If you already know how to do all that, of course, there are also advanced courses. For that, somewhere in the Philadelphia/Camden, NJ, area, beginning April 30, trainees will “spend time in the city in an extensive (extended) escape and evasion simulation. Students will be required to obtain food, water, and shelter. They will need to avoid capture, and they will be required to complete several tests or scenarios that will require advanced students to truly apply their scout and urban survival skills.” I love OnPoint’s final line: “Warning: Massive waiver required for this course!” These “urban survival” courses are run in Los Angeles, Philadelphia, Chicago, Dallas, Salt Lake City, and Conway, Arkansas. If only I had known about OnPoint earlier, I would have invited them to speak at Postopolis! LA. Check out their lock-picking gear. (Spotted via kottke.org).

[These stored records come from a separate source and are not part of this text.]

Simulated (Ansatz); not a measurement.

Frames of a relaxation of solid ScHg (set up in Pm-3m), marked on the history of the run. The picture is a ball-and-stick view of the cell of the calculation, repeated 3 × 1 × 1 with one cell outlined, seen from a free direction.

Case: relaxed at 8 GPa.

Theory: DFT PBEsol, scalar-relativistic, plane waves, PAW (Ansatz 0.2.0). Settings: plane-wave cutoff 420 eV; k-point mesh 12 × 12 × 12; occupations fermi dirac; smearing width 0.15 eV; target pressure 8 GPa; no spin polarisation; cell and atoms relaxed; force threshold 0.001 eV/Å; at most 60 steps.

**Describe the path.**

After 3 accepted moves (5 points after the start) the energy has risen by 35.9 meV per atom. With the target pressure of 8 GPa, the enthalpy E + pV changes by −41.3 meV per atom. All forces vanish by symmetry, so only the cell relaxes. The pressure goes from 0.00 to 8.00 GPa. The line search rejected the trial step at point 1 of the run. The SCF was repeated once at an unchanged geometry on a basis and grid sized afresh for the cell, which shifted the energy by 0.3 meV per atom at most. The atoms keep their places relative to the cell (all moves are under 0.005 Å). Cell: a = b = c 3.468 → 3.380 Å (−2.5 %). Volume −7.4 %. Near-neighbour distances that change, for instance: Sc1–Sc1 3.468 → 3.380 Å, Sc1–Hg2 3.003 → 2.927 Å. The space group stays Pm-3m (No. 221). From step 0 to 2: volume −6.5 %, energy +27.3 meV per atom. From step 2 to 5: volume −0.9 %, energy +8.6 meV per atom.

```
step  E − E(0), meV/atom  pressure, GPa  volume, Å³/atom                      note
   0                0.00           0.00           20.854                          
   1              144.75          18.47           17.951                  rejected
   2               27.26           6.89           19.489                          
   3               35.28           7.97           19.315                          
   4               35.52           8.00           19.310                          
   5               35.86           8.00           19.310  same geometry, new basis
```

[Image: Think you’ll survive a corporate kidnapping (or the coming apocalypse)? OnPoint Tactical disagrees; sign up for their courses to learn more].

—March 27-29: The City From Below hits Baltimore, Maryland, exploring, among other things, how “unanticipated futures are being imagined and built” in the contemporary metropolis. My problem with the event write-up, however, is that participating in “social justice struggles” appears to mean adopting a new, niche vocabulary full of analytically useless words like “herstories” – i.e. feminism’s own “Freedom Fries” moment – excluding from your audience many of the very people who would benefit most from such discussions. Emerging forms of grassroots urban self-governance don’t require bizarre, over-academized newspeak about “metropolitan rearticulation” and “horizontal framework[s] of participation.” We don’t need to know that you’ve read Judith Butler in order to organize a better youth basketball league, plant a roof garden, or campaign for affordable day care. I also have a growing problem with the fetishization of “resistance” in today’s leftwing political writing, as if “resisting” something is, in and of itself, a technique that only the left is capable of performing. But the Bush Administration “resisted” the Geneva Conventions and Alberto Gonzales “resisted” civil liberties laws, even as the Mormon Church “resisted” gay marriage in California. Resistance has no political affiliation, and it is tactically meaningless to promote resistance as a goal in and of itself. One need look no further than the conservative Counter-Reformation; as its very name indicates, this was a massive act of cultural and intellectual resistance. Indeed, to pretend that “resistance” is worthy of commendation at all only makes sense if you’ve built your entire movement around a shifting sequence of enemies who, by your own admission, are always one step ahead of you. The alternative – articulating, out of the blue and in the middle of nowhere, unsolicited enthusiasm for a more equitable future for everyone – would seem both substantially more effective and unifying. It seems little wonder, then, that many otherwise intensely interesting urban social justice movements remain rhetorically self-ghettoized, when their own communication strategies seem to exclude the very people they most urgently need to convince.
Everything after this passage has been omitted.